Formula 1 world champion Max Verstappen says the FIA should be conducting post-race inspections on drivers who are team-mates to those disqualified for technical infringements.

Last weekend’s United States Grand Prix saw both Lewis Hamilton and Charles Leclerc disqualified after the race due to their planks showing excessive wear.

Hamilton and Leclerc were two of four drivers from the 17 finishers to have their cars undergo a post-race inspection, the other two being Verstappen and McLaren’s Lando Norris.

But even after Hamilton and Leclerc were removed from the final classification, their team-mates George Russell and Carlos Sainz did not have their cars checked to ensure they complied with the regulations.

Verstappen questioned why the FIA did not carry out further checks on other cars because it was likely they too would have been found to have breached the rules.

“When you check one car of the team and it’s illegal, then I think you should check the other one as well,” Verstappen said, as quoted by RaceFans.

“That’s for me, the only thing. Because otherwise you DQ one, then the other one moves up one position where normally you always run quite similar set-ups.”

Verstappen doesn’t suspect Mercedes and Ferrari intentionally ran their cars too low to simply gain an edge in performance, blaming the limited practice time on a sprint weekend for the teams’ error.

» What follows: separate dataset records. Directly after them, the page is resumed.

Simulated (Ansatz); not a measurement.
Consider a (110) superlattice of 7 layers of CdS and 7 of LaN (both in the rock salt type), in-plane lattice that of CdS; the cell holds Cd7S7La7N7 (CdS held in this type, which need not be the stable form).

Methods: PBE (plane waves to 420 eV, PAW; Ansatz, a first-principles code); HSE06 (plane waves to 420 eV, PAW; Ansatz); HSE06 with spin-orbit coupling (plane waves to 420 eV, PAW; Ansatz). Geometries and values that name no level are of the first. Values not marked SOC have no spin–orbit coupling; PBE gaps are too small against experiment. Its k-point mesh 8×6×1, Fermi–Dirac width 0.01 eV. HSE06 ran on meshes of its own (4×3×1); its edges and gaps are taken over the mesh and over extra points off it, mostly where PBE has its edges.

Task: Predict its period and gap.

“I don’t think anyone does it on purpose,” he said. “It’s just even more because of this sprint format that you only have one practice session where you try to nail everything and once you are in the wrong, there’s nothing you can do.

“The only thing you can do is pump up the tyre pressures, but then you’re driving around on balloon tyres.

“So it’s of course not what you want to see, I guess also for them, as a team. Of course we know that dropping the car, it gives you performance, but I think it’s also just because of that whole format that you put yourself in this position, because normally I don’t think anyone in a normal weekend would run like that.”

The FIA has been criticised for only carrying out inspections on only four cars, which the governing body responded by insisting it would not be possible to check every car after a grand prix.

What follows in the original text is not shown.